Hello, Frank Indiviglio here. The Parakeet, Budgerigar or “Budgie”, Melopsittacus undulatus, arrived on the European pet scene in 1840 and has since become one of the world’s most popular pets. However, perhaps because they are small and inexpensive, Budgies are sometimes not viewed as “real parrots” by their owners, and consequently are not given the chance to show off their many talents. In addition to being wonderful mimics, Budgies can learn a great variety of tricks…and seem to take pleasure in doing so!
Getting your pet to accept your presence, and then to be comfortable with your hand in its vicinity, is an essential first step in training. This is generally quite simple, as budgies are sociable by nature and rather miserable without human or avian company. Please see this article for more on basic care and creating trust.
Originally designed for use with captive marine mammals, target training is a concept that has been successful with a variety of birds, mammals and even reptiles. During my years working for the Bronx Zoo, target training lessened the stress (on me and my charges!) of working closely with animals ranging from elephants to eagles. Basically, a target-trained animal will position its head (or other body part) next to a target when it is presented.
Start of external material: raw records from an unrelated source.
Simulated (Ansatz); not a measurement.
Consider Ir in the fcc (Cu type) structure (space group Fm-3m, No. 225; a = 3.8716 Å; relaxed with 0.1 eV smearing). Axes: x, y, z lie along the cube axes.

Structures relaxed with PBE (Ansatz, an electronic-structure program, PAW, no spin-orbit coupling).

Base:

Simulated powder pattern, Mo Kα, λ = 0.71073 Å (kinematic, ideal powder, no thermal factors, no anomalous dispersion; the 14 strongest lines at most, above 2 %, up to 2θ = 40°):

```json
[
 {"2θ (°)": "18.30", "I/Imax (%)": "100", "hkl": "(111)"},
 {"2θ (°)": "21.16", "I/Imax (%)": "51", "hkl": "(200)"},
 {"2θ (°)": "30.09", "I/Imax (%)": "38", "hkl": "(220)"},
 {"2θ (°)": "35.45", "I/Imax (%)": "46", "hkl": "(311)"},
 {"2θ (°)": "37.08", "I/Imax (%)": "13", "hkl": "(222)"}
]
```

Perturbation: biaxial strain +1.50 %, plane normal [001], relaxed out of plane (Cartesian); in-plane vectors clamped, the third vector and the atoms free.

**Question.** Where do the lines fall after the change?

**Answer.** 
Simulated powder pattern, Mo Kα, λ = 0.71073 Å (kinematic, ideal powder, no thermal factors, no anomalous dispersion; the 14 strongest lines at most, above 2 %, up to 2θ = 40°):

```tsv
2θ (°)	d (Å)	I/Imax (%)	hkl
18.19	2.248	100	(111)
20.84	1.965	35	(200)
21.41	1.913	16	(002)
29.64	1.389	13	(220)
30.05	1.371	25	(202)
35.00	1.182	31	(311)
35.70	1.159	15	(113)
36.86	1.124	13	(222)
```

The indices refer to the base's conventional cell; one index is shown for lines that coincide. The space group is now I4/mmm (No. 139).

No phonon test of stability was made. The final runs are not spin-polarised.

Parakeets take readily to target training; once this is mastered it will be easier for them to learn more complicated tricks. While it is not essential to begin with target training, I definitely recommend doing so rather than trying to jump straight into more difficult lessons.
A perch, branch or chopstick will serve well as your bird’s target. First show your pet the target through the bars of the cage without approaching or forcing contact. Eventually begin to move the target towards the bird…most individuals will explore the new object with their beaks. Once contact is made with the target, reward your pet with a treat. Continue to do this until the Budgie moves quickly toward the target each time it is presented. Try placing the target some distance from the bird to see if she or he recognizes it in new locations, and continue with rewards.
Eventually you can situate the target so that the Budgie must walk over, and then onto, your finger in order to reach it. This is an important milestone, and signals that your pet is ready to learn new behaviors, such as twirling around or pushing a ball. I’ll cover such tricks in the future; until then, please write in for details.
When training any animal, it is important that you are familiar with its individual personality. Parakeets are easily stressed by overly-enthusiastic owners, and will refuse contact if this happens. Never push your bird to learn, and keep in mind that on some days it will just not respond to training at all.
The length of your training sessions should be tailored to the individual bird, but 5-15 minutes is a typical “attention span”. Repetition is important, but only when the bird is ready. Withholding treats or scolding of any kind is pointless where birds are concerned, and will set back any progress that has been made.
It is often useful to use sound to reinforce what your bird has learned. Simple clickers (please see photo) are employed in zoos and circuses to signal “job well done”.
To use this technique, simply press your clicker (be sure the bird is familiar with the sound beforehand) each time the Budgie touches its target or otherwise does as you wish, and then provide a treat. Eventually, the sound of the clicker may stimulate the bird to perform…be sure to reward your pet as well.